Double Sigma combinations: $\sum_{j=0}^{11}\sum_{i=j}^{11}\binom ij$

Question

Find the sum. $$\sum_{j=0}^{11}\sum_{i=j}^{11}{i \choose j}.$$

I am getting the answer as $4095$ although the answer is given as $4092$.

Answer 1

Your answer is correct, since \begin{align*} \sum_{j=0}^{11}\sum_{i=j}^{11}\binom{i}{j}&=\sum_{0\leq j\leq i\leq 11}\binom{i}{j}\\ &=\sum_{i=0}^{11}\sum_{j=0}^i\binom{i}{j}\\ &=\sum_{i=0}^{11}2^i\\ &=\frac{2^{12}-1}{2-1}\\ &=4095 \end{align*}

Answer 2

Say you want to choose a non-empty subset of $\{0,1,2,\ldots,11\}$, which has $12$ members.

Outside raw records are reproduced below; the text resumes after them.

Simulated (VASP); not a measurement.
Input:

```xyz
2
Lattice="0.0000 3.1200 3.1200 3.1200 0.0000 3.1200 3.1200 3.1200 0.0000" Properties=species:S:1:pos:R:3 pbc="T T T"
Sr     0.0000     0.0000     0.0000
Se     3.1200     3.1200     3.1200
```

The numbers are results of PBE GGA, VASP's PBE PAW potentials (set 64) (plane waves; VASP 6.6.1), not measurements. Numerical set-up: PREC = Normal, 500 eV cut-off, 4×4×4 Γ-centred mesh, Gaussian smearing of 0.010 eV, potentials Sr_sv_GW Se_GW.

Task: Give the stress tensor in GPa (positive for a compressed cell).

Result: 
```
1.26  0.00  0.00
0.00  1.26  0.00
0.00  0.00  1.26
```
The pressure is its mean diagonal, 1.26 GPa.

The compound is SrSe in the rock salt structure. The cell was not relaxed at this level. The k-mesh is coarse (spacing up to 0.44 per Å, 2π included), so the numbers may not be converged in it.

Since the subset to be chosen is non-empty, it has a largest member. Let $j$ be the number of members other than the largest member. There can be $11$ other members or $0$ other members or anything in between. Call the largest member $i$, and observe that $i$ must be at least $j$, since it can be equal to $j$ if, but only if, the $j$ non-largest members are $0,1,2,\ldots,j-1.$ The largest member is in the set $\{j,j+1,j+2,\ldots,11\}.$ Thus the total number of possibilities is $$ \sum_{j=0}^{11} \sum_{i=j}^{11} \Big( \text{number of ways to choose $j$ members from $\{0,1,2,\ldots,i-1\}$ } \Big). $$ $$ = \sum_{j=0}^{11} \sum_{i=j}^{11} \binom i j. $$

But the total number of non-empty subsets of $\{0,1,2,\ldots,11\}$ is $2^{12}-1 = 4095.$